The president's words were clearly crafted to draw fire from both sides in the American gun debate and no doubt they will. For my part, it is difficult to accept the president's apparent pride in having opened our national parks to concealed weapons, a policy that is opposed by every law enforcement group charged with the security of those parks. But beyond the "pox on both your houses" positioning, the president's call for consensus solutions to the plague of gun violence holds out great promise for progress to save lives.

For me, the most significant sentence in the article, and one curiously overlooked by the early commentators, is this: "If we're serious about keeping guns away from someone who's made up his mind to kill, then we can't allow a situation where a responsible seller denies him a weapon at one store, but he effortlessly buys the same gun someplace else." This is an unambiguous reference to a deadly anomaly in our gun laws. Under the Brady Law background check system, if a gun is purchased from a licensed dealer, there must be a background check, but in most states, if it is purchased from an unlicensed private seller, no check is required. Often these private sales occur at gun shows -- thus legislation has been introduced to close this "gun show loophole."

But the "gun show loophole" is really part of a larger loophole: in most states private sales do not require a background check, whether they occur at a gun show or not. This means that criminals and other legally prohibited gun buyers may be turned away at a licensed dealer, only to "effortlessly" purchase guns elsewhere. Significantly, the president did not mention gun shows in particular, but rather said "we can't allow" the broader private sale loophole to persist. The president clearly articulated the rationale for extending Brady background checks to virtually all gun sales. It is a reform the Brady Campaign has been advocating for many years.

The president did speak of other needed improvements in the background check system, including improving state reporting of the records of prohibited persons to the background check system. But he did not stop there. The president seems to recognize that, as important as it is to improve the records in the existing system, the problem of incomplete records pales in significance to the reality that, according to researchers, for about 40% of gun sales, there are no background checks at all. The president wrote that we must "make sure that criminals can't escape" the system of background checks. The private sale loophole is the widest, most inviting, avenue of escape.
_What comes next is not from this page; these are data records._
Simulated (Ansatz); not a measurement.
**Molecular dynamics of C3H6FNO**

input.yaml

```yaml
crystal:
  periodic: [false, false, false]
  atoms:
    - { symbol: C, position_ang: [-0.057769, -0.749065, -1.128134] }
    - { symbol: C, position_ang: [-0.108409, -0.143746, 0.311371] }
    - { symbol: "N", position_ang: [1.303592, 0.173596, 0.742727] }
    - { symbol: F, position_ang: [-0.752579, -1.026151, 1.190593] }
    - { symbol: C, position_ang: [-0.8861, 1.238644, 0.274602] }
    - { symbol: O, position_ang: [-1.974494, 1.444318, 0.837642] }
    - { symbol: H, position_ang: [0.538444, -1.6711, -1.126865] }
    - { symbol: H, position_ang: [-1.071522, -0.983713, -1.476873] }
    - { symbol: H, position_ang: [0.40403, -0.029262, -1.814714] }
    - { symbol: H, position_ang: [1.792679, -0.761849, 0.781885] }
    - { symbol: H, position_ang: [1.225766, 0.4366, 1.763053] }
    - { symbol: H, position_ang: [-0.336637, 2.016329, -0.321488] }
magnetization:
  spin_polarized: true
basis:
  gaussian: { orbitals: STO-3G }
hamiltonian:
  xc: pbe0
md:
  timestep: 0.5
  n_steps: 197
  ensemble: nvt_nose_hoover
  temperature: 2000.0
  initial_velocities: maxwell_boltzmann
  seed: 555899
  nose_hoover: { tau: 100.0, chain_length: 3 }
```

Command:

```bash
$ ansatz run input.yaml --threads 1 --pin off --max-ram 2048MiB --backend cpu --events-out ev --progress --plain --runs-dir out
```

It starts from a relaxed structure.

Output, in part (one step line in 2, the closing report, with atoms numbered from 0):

As recent polling has shown, the proposal to extend Brady background checks to all gun sales is solidly in the middle of public opinion on this issue, receiving strong support even from gun owners. An astounding 86% of Americans, and 81% of gun owners, support universal checks.

Poll results like this demonstrate the mistake of viewing the gun issue as representing a great cultural divide between "gun-haters" and "gun-lovers." Framing the issue in this way is of great benefit to the National Rifle Association, allowing it to keep its followers in a constant state of fear and agitation that every sensible proposal is really a plot to weaken the resistance to ultimate gun confiscation. If president Obama is looking for consensus, he will find it. A policy of "no check, no gun, no excuses" has spectacular public support and will save countless lives.

Predictably, the NRA already has rebuffed the president's invitation to discuss the gun violence problem, with a typically obnoxious letter rejecting even the idea of a national dialogue on guns. Having collected millions in donations stoking the fear of an Obama gun ban, the NRA can't very well consort with such a committed "enemy" of the Second Amendment. The NRA has now fallen neatly into the president's category of those who "aren't interested in participating" in the "new discussion" because they "will predictably cast any discussion as the opening salvo in a wild-eyed scheme to take away everybody's guns." Perhaps the NRA's absence from the discussion will allow the real voice of gun owners to be heard.

At some point soon, the president must move beyond discussion to action and leadership. Far from being part of the solution, the NRA has shown, once again, that it is the problem. If President Obama truly wants a system that no longer allows countless violent criminals to "effortlessly" avoid background checks, eventually he will have no choice but to confront the gun lobby, and defeat it.